This month features a fairly typical PGA Tour schedule for May. The big event is The Players Championship, and there are some other good events at top-drawer courses – the Wells Fargo, the Byron Nelson, the Colonial event and The Memorial.
But this is the last time it’s going to be like this.
The Tour announced last year that, starting in 2019, the PGA Championship will move to May. It has been contested in August since 1972 with the exception of 2016, when it moved to July to accommodate the Summer Olympics.
Therein lies part of the reason for the switch. With the pros now poised to compete in the Olympics every four years, the Tour didn’t want to have to move its last major on that cycle.
There’s a much better reason, though: Let’s call it the Must Watch factor.
Certain tournaments are Must Watch. The majors, of course. For many golf fans in California, the AT&T Pebble Beach Pro-Am can’t be missed. The Players is a good one, if for no other reason than to watch them navigate the 17th green.

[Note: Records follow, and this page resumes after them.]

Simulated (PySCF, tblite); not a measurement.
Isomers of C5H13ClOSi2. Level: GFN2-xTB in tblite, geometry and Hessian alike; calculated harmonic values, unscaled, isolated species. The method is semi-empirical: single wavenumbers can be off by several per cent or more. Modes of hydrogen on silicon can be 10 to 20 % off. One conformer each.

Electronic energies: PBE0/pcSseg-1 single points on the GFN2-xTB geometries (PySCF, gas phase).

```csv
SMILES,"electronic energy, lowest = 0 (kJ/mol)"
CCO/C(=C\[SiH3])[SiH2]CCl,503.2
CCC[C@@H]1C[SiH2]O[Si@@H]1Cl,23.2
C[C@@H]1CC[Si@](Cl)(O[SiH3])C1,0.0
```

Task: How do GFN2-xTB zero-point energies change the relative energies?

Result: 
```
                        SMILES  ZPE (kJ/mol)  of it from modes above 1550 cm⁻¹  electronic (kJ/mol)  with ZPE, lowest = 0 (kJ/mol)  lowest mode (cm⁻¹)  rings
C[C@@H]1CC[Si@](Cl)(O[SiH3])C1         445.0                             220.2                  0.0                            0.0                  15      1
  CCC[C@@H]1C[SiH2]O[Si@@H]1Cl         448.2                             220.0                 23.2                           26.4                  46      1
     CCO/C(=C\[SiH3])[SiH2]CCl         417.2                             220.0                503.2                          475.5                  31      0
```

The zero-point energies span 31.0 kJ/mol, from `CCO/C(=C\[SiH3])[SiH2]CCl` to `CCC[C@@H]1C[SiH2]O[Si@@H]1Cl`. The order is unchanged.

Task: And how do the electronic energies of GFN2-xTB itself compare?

But the big problem with the PGA Tour schedule, for as long as I can remember, is that there haven’t been enough Must Watch events between the Masters and the U.S. Open.
There are a lot of Pretty Goods. Some of those tournaments this month fall into that category. They’re on some cool courses. They have a good field. I’ll watch if I can.
But the schedule has never made much sense. Once The Players was moved from March to May, we had to wait what seemed like forever for the Masters. And then the wait was even longer for the U.S. Open unless you consider The Players a major, which most people don’t.
Now things will be spaced out logically.
The West Coast Swing will finish up, and then there will be some decent events in Florida before everyone heads to TPC Sawgrass for The Players. It’s a more interesting tournament, with less predictable weather, in March, and it’s the perfect leadoff event for the schedule of majors and semi-majors.
It will whet our appetite for the Masters, as it did before, and then we won’t have to wait too long for the PGA – which, in turn, will get us revved up for the U.S. Open.
Best of all, it will make The Open Championship the last major of the year. When the player holding the Claret Jug is declared the “champion golfer of the year,” it actually will mean something because it won’t be as if there’s another major right behind it.
If the playoffs are contested in August, as they figure to be, that will eliminate the pileup in the schedule caused by having the playoffs too close to the Ryder Cup or Presidents Cup.
When the Olympics roll around every four years, there will be a comfortable gap between The Open Championship and the Summer Games.
And it accomplishes something else: Golf no longer will contest its playoffs while the NFL season is underway.
It all fits.
I had my doubts at first. I wrote last September in this very same newsletter that I didn’t like the idea of giving in to football.
“Is America still going to be in a football frenzy in 20 years – or even in 10 years?” I wrote.
I still feel that way. But since then I’ve come up with another idea. If the NFL becomes vulnerable at some point, which still is a long way away, the Tour always could invent some new tournament for September if it so chooses.
Now that I’ve had a chance to look at this and see how it all lays out, I think it makes a lot of sense. I especially like having a major to watch in May, and I’m betting a lot of people will show their agreement by turning on their TVs – the ratings figure to be better in May than they’ve been in August, when the PGA felt more like an afterthought.
So when you’re not teeing it up, check in on how the pros are doing this month. It should be Pretty Good, but a year from now, there will be a Must Watch.